This project aims to collect a small but diverse set of documents that represents virtually every real-world use-case for digitizing documents with OCR. The goal is to include a handful of every document type (e.g. book, academic paper, magazine), document layout (e.g. single column, multi-column, table), and scanning condition (e.g. screenshot, high-resolution scan, low-resolution scan).
Many corpuses used for benchmarking OCR contain a large number of homogenous documents. For example, a benchmark may use a corpus of 10 thousand scanned academic papers. This leads to benchmarks that are slow to run and produce the mere illusion of robust results.
There is no reason for a benchmark to include many documents that are essentially identical. If an OCR program is 98% accurate for a single two-column English document scanned at 300DPI, it will likely produce similar results for other two-column English documents scanned at 300DPI. Having 10,000 such documents does not make the benchmark more robust in a meaningful way. The program may still perform extremely poorly with other types of documents--for example, documents with different layouts, documents that use a different vernacular, documents scanned at a different resolution, etc.
The corpus may include all printed documents that a user may need to digitize using OCR. This includes most document types--books, forms, receipts, newspapers, etc.

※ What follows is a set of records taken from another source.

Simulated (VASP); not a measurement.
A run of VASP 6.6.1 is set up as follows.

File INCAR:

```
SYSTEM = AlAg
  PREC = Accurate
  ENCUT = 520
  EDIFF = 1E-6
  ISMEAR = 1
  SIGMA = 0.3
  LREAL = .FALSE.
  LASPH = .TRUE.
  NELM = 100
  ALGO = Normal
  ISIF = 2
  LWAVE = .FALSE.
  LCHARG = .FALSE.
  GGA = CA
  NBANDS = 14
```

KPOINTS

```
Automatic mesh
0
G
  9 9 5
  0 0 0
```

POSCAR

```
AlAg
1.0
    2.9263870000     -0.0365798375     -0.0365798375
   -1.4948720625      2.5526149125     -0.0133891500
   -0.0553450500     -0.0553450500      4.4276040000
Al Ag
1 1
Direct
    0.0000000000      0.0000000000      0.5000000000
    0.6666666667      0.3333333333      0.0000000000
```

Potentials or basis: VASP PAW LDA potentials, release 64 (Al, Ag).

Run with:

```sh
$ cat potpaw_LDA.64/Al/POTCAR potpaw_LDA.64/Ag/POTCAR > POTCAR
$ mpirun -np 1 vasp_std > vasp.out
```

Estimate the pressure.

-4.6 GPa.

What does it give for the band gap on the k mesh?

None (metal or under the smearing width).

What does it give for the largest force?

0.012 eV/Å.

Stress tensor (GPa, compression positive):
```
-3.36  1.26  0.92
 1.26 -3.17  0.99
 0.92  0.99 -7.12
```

The following types of images are outside the scope of this project. In all cases, these document types are excluded because they present unique/specific challenges that are not broadly applicable to general document digitization use-cases.
- Handwritten text
- Most OCR programs do not work with handwritten text, and do not claim to support it.
- CAPTCHAs
- CAPTCHAs are deliberately designed to be adversarial to common OCR programs.
- Pictures of non-documents
- License plates, T-shirts, street signs, etc.
- Traditional OCR programs are not designed for these types of applications, and are not the best approach.